Redesigning the Nonprofit Sector in Brief in R
In the Urban Institute’s Center on Nonprofits and Philanthropy’s annual Nonprofit Sector in Brief, we discuss trends in the number and finances of 501(c)(3) public charities and updates on private charitable contributions and volunteering. Data are drawn from Urban’s own National Center for Charitable Statistics (NCCS) data and other premiere sources of nonprofit data, including the Giving USA Foundation, the Foundation Center, and the Bureau of Labor Statistics. The Nonprofit Sector in Brief is one of our center’s most cited publications and is widely used by educators, policymakers, and practitioners alike.
Historically, it has been a bit of a pain to write.
Merging data across such disparate sources isn’t easy. Creating the 2015 brief involved using structured query language to aggregate and analyze NCCS relational databases, exporting those results to a series of linked Excel workbooks, combining them with other results from related analysis in Stata, creating figures and tables using Excel, and writing the final document in Word before exporting it as a PDF and publishing it on urban.org.
The process, and the final product itself, changed little from year to year. Discounting the numbers and statistics at the heart of the brief, the formatting, the figures, and even the text were almost identical every year — we were repeating the same work to achieve similar results.
The process was inefficient. But if that’s the way it’s done, that’s the way it’s done, right?
A new era for NCCS
Wrong (obviously, to anyone reading a data science blog). Recent changes in the NCCS have jump-started a redesign of our Nonprofit Sector in Brief as part of a larger initiative to make NCCS data more accessible, transparent, and reproducible.
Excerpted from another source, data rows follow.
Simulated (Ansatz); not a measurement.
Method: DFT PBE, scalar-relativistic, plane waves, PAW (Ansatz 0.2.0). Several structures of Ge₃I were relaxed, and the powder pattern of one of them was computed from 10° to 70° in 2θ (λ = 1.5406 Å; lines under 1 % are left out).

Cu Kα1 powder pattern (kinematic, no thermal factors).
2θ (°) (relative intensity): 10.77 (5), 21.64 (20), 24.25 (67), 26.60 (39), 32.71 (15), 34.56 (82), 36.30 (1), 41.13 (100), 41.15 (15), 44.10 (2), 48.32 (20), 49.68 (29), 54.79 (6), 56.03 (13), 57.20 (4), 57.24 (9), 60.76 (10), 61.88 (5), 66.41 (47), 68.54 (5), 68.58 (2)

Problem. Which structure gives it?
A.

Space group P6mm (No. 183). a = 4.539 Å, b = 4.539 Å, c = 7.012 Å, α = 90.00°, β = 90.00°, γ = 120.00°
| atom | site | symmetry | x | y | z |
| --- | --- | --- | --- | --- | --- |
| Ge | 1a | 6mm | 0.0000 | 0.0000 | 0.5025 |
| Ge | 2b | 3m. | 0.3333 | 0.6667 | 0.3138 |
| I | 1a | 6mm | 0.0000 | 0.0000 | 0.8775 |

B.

In 2017, we unveiled the National Center for Charitable Statistics Data Archive as the first step in this initiative. Historically, NCCS data were distributed through a registration and fee–based system — you could find some aggregate numbers on our website (and in the Nonprofit Sector in Brief), but full access was restricted to those willing to pay for it. The new data archive, for the first time ever, released all our data (almost 30 years’ worth on all nonprofit organizations registered in the US) in CSV format for free, without requiring registration. NCCS data are now more accessible than ever.
This month, we’ll unveil the next step: our new website. Designed with our new initiative’s core tenets in mind, the new website allows users to find not only NCCS publications but also the data and code used to create those publications.
And a new Nonprofit Sector in Brief
When considering how existing NCCS products might migrate to our new website, the Nonprofit Sector in Brief was an obvious candidate for a focused redesign as a reproducible, iterative document using R.
First, as mentioned, the brief’s creation was inefficient. Moving from the suite of systems described above to a single system would streamline the process and reduce possible translation errors between analysis platforms.
Second, we knew that any additional effort spent on this iteration of our annual report would pay off — time spent this year could be recouped with faster turnaround in the future.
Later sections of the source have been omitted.